The predicted rain started about 20 minutes into my journey. Basically a straight line along motorways through Valladolid to Santander. Now with lashing rain.
With little to focus on, the rain, wind, cold, thoughts of work, tax bills and corrupt, disenguinous government all start to darken the mood. I can feel the black dog nipping at my heels. Been here many times. Hopefully temporary. Time to gently guide him back to the kennel.
The cross winds are buffeting. You have to relax otherwise the wind hitting your body transfers to the handle bars.
What am going to do in Santander? I see a sign for Burgos (I imagine it’s pronounced how a Glaswegian would say a plural of beef burger?).
The rain and wind continue. I get to Burgos and it is coming heavier. My fingers are numb (right hand in particular, the grip on throttle restricts the circulation – I wiggle my fingers). I am bursting for pee. Fuel on empty. A petrol station (repsol sponsor honda so it’s fitting) assists on 2 of the 3 issues. On to the ‘centro’
I eventually park up unload everything and lock it. It seems a lovely place. On the Camino route if memory serves.
I find a pizza place. Order a 4 cheese pizza and order a coffee. They don’t do hot drinks! My coat and gloves are soaked. They only do one size of pizza. 14 euro. Enough for 2. I finish it. The guy cooking the pizzas has a chat and wishes me luck getting to Santander. He recommends a stop. I tell him I will call in. If the weather was better I would.
I wander around and then decide to head off. The rain has subsided. There is a mountain road N623. It might be better than the dual carriageway, it’s mostly in the valley so sheltered from the wind (it is also an attempt to change focus from dark thoughts that niggle away). To get to the 623 I have to use a dual carriageway.
The side winds are frightening. I am leaning to go in a straight line. This is horrible. Luckily the roads are empty so being blown into another lane has less chance of consequences.
I turn off onto the N623. Initially the wind calms and then a few sections and it is back to being a matter of survival. I can see mountains up in front. The road carves through the huge lumps of rock. It is much more enjoyable. The winds are still an issue.
It is like a small scale grand canyon. The road changes again. Climbs higher. The mist soaks me again. I am torn between getting the hammer down and getting to the port before the weather turns for the worse or taking my time and accepting whatever comes.

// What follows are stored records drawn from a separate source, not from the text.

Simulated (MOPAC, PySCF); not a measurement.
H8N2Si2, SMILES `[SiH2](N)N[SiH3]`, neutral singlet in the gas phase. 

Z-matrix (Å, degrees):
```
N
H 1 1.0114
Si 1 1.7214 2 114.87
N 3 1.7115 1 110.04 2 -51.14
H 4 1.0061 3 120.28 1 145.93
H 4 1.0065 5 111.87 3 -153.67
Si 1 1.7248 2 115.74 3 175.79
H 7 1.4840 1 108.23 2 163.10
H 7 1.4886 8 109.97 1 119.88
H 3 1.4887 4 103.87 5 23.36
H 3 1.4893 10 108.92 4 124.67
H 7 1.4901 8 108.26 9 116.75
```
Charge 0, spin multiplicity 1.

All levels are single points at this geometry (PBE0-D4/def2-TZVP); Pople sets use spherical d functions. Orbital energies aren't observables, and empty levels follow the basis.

I reach Santander. My worse fears, as per typical didn’t come to fruition, it was not a pleasant journey however.
I call in at a small cafe for a coffee (don’t even bother with tea anymore) and then on to find the port.
I manage to get on early and find my room. 8 x 8 ft with no window. Marvelous. I take a walk. I sit talking to couple but catch the eye of a familiar face. I have no idea who it is. So I ask. “Mate, I am sorry to interrupt but I know you …”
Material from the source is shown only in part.